Friday, January 24, 2014

How Many Times Have We Heard…

We’ll be back for you right after…

This is most prominent in New York, when we were dropped for the non-discrimination bill in 2002 we heard the promise then, we will help pass the gender inclusive non-discrimination law, GENDA. Well we are still waiting. Then in April of 2008, the Empire Pride Agenda scheduled a big rally for GENDA legislation, however, a few days before the rally Governor Paterson said that he supported marriage equality…BAM, over night the rally focus became marriage equality and we had tire tracks over us again.

Autostraddle has an article by Casey Quinlan about the failed promise,
New York Can Pass Same-Sex Marriage But Not Trans* Protections: How GENDA Died

A few months ago, a bill supporting the rights of transgender and other gender nonconforming people failed to come up for a vote in the New York State Senate. It died quietly years after Republicans and Democrats came together to vote in support of same sex marriage. Like most failed legislative efforts, there usually isn’t one clear-cut reason for its downfall. A myriad of forces were working against the bill: a coterie of Democrats aligned with Republicans, a lack of unity in the advocacy community and a wider political problem in how elected leaders perceive Americans’ opinions of transgender people.

Let’s start with the obvious: The bill wasn’t prioritized as same sex marriage efforts were, which is not a story only familiar to New York, but the whole country. Same sex marriage has been the central focus of major LGBT rights organizations for years, to the consternation of many LGBT rights activists, who believe issues that impact impoverished people, and/or people of color, have been neglected. After DOMA, one would think this would be the best time for activists to shine a light on other issues, such as hate crimes against LGBT people.

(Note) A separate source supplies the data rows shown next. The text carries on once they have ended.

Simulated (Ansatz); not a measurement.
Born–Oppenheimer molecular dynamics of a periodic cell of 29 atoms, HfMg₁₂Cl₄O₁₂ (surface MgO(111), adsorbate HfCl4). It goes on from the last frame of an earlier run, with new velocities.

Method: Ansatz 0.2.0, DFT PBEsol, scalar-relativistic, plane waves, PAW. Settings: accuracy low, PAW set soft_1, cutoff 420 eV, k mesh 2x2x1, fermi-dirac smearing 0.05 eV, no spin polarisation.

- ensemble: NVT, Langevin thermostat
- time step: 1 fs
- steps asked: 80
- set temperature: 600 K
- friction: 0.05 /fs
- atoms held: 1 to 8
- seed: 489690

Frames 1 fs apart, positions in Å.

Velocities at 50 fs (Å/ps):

But that hasn’t proven to be the case, at least in New York.
The article goes on to say that the organizations spent over $1 million to lobby for marriage equality but only $250,000 on GENDA. It points out that the Empire State Pride Agenda ad campaign doesn’t use the word “transgender” or show any trans-people in the ads, it says that,
A video that is basically the same as the radio advertisement showed on local television stations as well, showing a map of the United States, and captions, but never mentioned the word “transgender” or showed any photos of actual transgender people or gender nonconforming people. Contrast that advertisement with an ESPA advertisement run in 2009 campaigning for same sex marriage rights, named “Barb & Don,” in which an older couple talks about their daughter’s wife and children. It is a heartbreaking ad because you see the people ESPA is fighting for. Photo after photo is shown of Amy and her wife and daughter. Both television ads lasted 30 seconds.
There doesn’t seem to be the same drive from some of the organizations that worked for marriage equality. The article also cites the lack of trans-leadership,
Sallans [a trans-man who speaks as an activist on transgender issues] said that one of the most significant issues preventing the kind of engagement that is necessary for legislative victories from happening is the lack of transgender people in those organizations’ leadership.
The legislature and the governor does not seem to be behind the bill but the public is,
A poll of 600 New York voters by Global Strategy Group found that 78 percent supported its passage. Seventy-nine percent of New York City residents, 82 percent of downstate suburban voters and 74 percent of Upstate New York voters supported it. Even 67 percent of Republicans and 78 percent of Independents polled supported the bill.